A: Great question! We are very good at managing our smaller capital improvement projects within pre-determined schedules and with little adverse impact on operations or our customer base—students, faculty, staff, and visitors.
Having said that, there has definitely been a trend with our new developments (Marine Drive Residence, Ponderosa Commons Phase 1 and 2, and most recently, Orchard Commons). These are large and complex projects. It is, unfortunately, common in the marketplace for projects of this scope to run into schedule challenges as they approach completion. Outside a university setting these delays are frustrating but not necessarily critical. At a university—where the start of school is a fixed date—students need to move into housing on a set date and will need to access amenities such as food and child care services. This sort of hard deadline puts added pressure on a project and often results in what I fondly call a “rough landing.” In other words, it presents a challenging and very tight transition from construction to occupancy and operations.
Each project we undertake gives us an opportunity to learn and adapt our processes for future projects. Nevertheless, each project is unique—and our reliance on external service providers (general contractors, construction, trades, etc.) means many things that impact a project’s schedule are outside of our control.
Q: Is there a specific area you hope to improve in the next year? Why?
A: We are really good at what we do, in all areas. Survey results show this. When I have the opportunity to visit other university campuses and see what they are doing, I often return with some new and interesting ideas, but I also come back refreshed in knowing that our services really are second to none in Canada—and rival the best schools across North America. Of course, we are always interested in improving our services any way that we can. Here are a few examples of the projects that are currently underway:
- Catering: We are currently rebranding our catering group, Wescadia Catering, with an emphasis on enhanced service and business growth.
- Student Residences: Acadia Park and Thunderbird residences are currently undergoing facility enhancements that will improve the quality of life for our residents.
- Capital Projects: With so many new projects, we are always trying to improve the process through which projects transition from construction to operations.
- Elevators: One major frustration that many of us at UBC face is elevator shutdowns. To mitigate the impact of elevator shutdowns, we are developing improved maintenance contracts with the companies who install and service elevators in our buildings.

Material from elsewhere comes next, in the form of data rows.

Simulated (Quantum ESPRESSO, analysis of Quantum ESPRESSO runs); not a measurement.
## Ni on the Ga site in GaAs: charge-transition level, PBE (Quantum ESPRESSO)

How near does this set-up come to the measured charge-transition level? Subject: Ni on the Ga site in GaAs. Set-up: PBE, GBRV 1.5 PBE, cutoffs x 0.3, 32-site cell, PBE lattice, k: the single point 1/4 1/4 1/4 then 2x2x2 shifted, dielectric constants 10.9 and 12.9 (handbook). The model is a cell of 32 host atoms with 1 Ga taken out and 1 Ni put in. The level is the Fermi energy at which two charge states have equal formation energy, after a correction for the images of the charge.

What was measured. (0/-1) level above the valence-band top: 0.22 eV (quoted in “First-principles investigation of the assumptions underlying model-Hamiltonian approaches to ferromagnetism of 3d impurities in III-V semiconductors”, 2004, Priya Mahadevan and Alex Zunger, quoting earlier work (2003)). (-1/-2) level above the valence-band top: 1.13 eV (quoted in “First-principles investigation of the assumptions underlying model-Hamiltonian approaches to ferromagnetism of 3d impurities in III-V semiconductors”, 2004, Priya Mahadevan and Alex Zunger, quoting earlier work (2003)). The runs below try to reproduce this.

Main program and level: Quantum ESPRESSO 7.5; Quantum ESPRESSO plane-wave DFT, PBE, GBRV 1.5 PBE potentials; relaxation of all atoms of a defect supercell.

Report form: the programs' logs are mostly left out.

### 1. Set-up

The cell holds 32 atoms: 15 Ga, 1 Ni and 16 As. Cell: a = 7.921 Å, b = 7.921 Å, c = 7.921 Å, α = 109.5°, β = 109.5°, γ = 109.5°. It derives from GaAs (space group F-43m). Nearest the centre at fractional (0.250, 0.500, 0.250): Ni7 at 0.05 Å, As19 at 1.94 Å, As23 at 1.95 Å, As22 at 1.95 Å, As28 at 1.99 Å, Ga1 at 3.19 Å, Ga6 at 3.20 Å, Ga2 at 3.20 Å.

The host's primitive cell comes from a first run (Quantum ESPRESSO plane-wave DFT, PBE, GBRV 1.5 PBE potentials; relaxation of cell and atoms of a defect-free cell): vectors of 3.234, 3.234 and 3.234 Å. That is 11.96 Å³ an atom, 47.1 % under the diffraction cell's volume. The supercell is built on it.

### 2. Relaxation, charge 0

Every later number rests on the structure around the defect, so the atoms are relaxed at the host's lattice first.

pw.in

These are just a few of the key areas that are top of mind, but we are always trying to improve our services and processes across all areas and wherever possible. If you think of anything that could be improved, make sure let us know!
Q: How much debt does SHHS carry?
A: It’s important to preface this answer by noting that our current growth is unprecedented and growth like this has a price tag. SHHS does not receive a subsidy or funding from external sources; one hundred percent of our budget comes from revenue for the services we provide. Additionally, we are responsible for the mortgages associated with new developments and our capital projects. Our current debt load, including the mortgage for Orchard Commons, is nearly $500 million. That is a substantial debt, but reasonable considering the demand for growth in areas like on-campus housing and campus amenities. UBC continues to support our current growth strategy and we continue to effectively manage our finances, with 34.6% of our revenue directed towards repayment.
Q: I’ve heard that we are short-staffed in Food Services. What are we doing about that and how can I help?
A: The opening of Open Kitchen at Orchard Commons this summer put an extra burden on the annual hiring process this year. In early August we had 80 vacant positions to fill—an unprecedented need. We are still hiring for positions in Food Services, mostly for culinary positions in the residence dining rooms, including cooks and GWHs.
We’re always interested in referrals, so staff across SHHS can definitely help. As an incentive to staff, we have a new employee referral program for Food Services. How the program works is if you refer someone and they get hired, you get a $50 gift card to the UBC Bookstore. Once the person you referred reaches 90 days of employment, you receive a second $50 UBC Bookstore gift card.
Q: What do you see as the future of the UBC residence community?
A: Growth. We know that demand continues to exceed our supply, despite recent housing additions, and we know that resident students have a better overall campus experience and are more engaged and connected to student life than commuter students. With the growth we’ve experienced and with more to come, UBC is well positioned to provide a variety of unique and innovative housing options. In particular, there is demand and opportunity for providing additional year-round housing options, which also helps to create year round vibrancy on campus.
Q: We keep building more buildings, but we still have a substantial waitlist for student housing. Why is that?
A: There are a few key factors that result in a continued waitlist for on-campus housing:
- The Lower Mainland real estate and rental market is having a distinct impact on UBC students’ ability to find off-campus housing. With the increasing cost of rental housing, particularly in Vancouver, many students are seeking on-campus housing opportunities.
- The growth of international student enrolment at UBC is another significant factor. There is a high demand from this group of students for on-campus housing. Ninety-two percent of international students live in residence in their first year at UBC and 70% seek on-campus housing for the remainder of their time at UBC.
- Student satisfaction is a major factor affecting the demand for on-campus housing. In other words, “success begets success.” Students can really see the benefits of living in on-campus student housing and the many ways that it enhances their student experience. With nearly 11,000 student beds—and an increased number of year-round residences and on-campus amenities—UBC has transformed into a much more vibrant community 24/7 and 365 days a year.
We are addressing the demand for on-campus housing with a thoughtful and aggressive growth strategy. Last year we opened the successful Ponderosa Commons; we have just opened Orchard Commons—including Open Kitchen, a third residence dining room; in Summer 2017 we will be opening Brock Commons, an innovative tall wood building, and a new building at Totem Park; and in 2019, we will be opening Gage South (Exchange Residence), a unique student residence that will contain our innovative Nano Studios. This fall we will be looking closely at our growth needs beyond 2019.
Q: Did anyone from the SHHS management team work on Move In Day?
A: A vast majority of the SHHS leadership team and their reporting managers helped out on Move In Day. Move In Day is a critical part of the new student experience and every one of us is keen to participate in making a great first impression for students and their families.
I had the pleasure of spending the morning with UBC’s new President Professor Santa Ono at Place Vanier and Orchard Commons. He had a wonderful morning meeting some of our new students and their families, welcoming them to campus, and, of course, taking selfies with them!